Growing an authentic training network in the Great Lakes region

BUILD is, in part, a network. But networks are notoriously hard to create and manage. And building a network in a context such as Africa’s Great Lakes region (comprised of Uganda, South Sudan, Kenya, Tanzania, Rwanda, Burundi and DRC), can appear, to the outsider, a somewhat daunting task. Yet on the ground, networks and relationships already exist, and one of the ways in which BUILD has grown is through making sense of, and drawing on, these relational networks and the common context they are set in. Furthermore, we believe that BUILD is part of God’s mission to grow his church. He is at work in the various relationships and contextual factors, and we should not be surprised by signs of that. This story illustrates that.

In November we began to train a new cohort of trainers for the Great Lakes region, with representatives from Uganda and five of the surrounding countries coming to a central training event near Kampala, including two from the Democratic Republic of Congo (DRC). It was the first time anyone from that country had come and given the sheer size of the continent’s second largest country we would have been forgiven for being concerned about how the work would link in.

Providentially, one of the existing trainers in the programme, Joseph, came to the event simply to meet and greet some of the team. Joseph had once visited the DRC, three years previously, and had preached in the cathedral of Aru Diocese, not far from the border with northern Uganda, close to Joseph’s parish. He shared with us how he had run into problems at the border, but how someone from the diocese called Emmanuel had come to help him and then looked after him during his stay. And so there was great surprise when Joseph discovered that the very same Emmanuel was one of the two trainees who had come from DRC for the BUILD training in Kampala, and there was much joy when they were able to reconnect face-to-face. Joseph, who is training local leaders in the north of Uganda, quickly offered to visit Emmanuel in DRC and to help him spread the work of BUILD in his diocese.
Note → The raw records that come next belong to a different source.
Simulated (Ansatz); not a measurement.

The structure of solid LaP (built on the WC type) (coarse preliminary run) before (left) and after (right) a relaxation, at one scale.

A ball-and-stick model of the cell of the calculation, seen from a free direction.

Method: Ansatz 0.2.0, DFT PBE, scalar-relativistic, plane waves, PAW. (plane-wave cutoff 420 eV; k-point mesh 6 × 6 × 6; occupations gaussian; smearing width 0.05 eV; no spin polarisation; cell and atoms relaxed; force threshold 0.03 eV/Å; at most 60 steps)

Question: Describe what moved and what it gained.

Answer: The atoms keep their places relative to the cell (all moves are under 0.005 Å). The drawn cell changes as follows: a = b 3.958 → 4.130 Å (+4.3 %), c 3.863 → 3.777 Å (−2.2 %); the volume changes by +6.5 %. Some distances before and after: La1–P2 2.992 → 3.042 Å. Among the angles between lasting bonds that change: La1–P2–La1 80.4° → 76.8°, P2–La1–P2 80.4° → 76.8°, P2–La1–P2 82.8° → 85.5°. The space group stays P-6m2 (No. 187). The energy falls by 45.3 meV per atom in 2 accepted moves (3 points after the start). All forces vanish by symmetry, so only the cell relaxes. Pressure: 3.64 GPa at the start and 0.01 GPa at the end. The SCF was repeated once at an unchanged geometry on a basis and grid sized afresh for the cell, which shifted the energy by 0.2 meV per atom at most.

While on its own this might seem like a small link it is a powerful illustration of the importance of relationships set in a common context; one in which God is at work. Who could have choreographed that connection and its outcomes?

And that common context is the backdrop that provides such fertile soil for these relationships and God’s work in them. BUILD is developing primarily in the Great Lakes region, an area characterised by its many linkages. Ethnic groups and kingdoms straddle national borders that were imposed, arbitrarily, by colonial powers; and languages are shared and inter-related. As a result, most people are multilingual, with their second or third language being regional rather than local, including Kiswahili, English and French.

The links are also ecclesiastical and spiritual. For example, prior to 1979 the Church of Uganda was part of the Province of the Church of Uganda, Ruanda-Urundi and Boga-Zaire, which reached across Rwanda and Burundi and into what is now the eastern DRC. It was only from 1979 that the Church of Uganda was created as a province with borders that corresponded to the country’s state borders.

And the gospel spread originally along cultural and linguistic pathways, spearheaded by the remarkable early Baganda evangelists, such as the famous Apolo Kivebulaya who took the gospel to the west of Uganda in 1895 and then went on to spend the rest of his life among the Mboga people of eastern Congo. Later the Revival of an increasingly nominal Church retraced similar relationships from the 1930s. Thus the soil for BUILD in the Anglican Church in the Great Lakes region is not only the tightly structured shape of the provinces, dioceses, archdeaconries, parishes, sub-parishes and local churches, but also the cultural and linguistic and economic networks.

All this, and more besides, holds out great promise for the development of a strong, sustainable BUILD training network: God at work; a rich network of relationships; and a common background in which it is very much at home.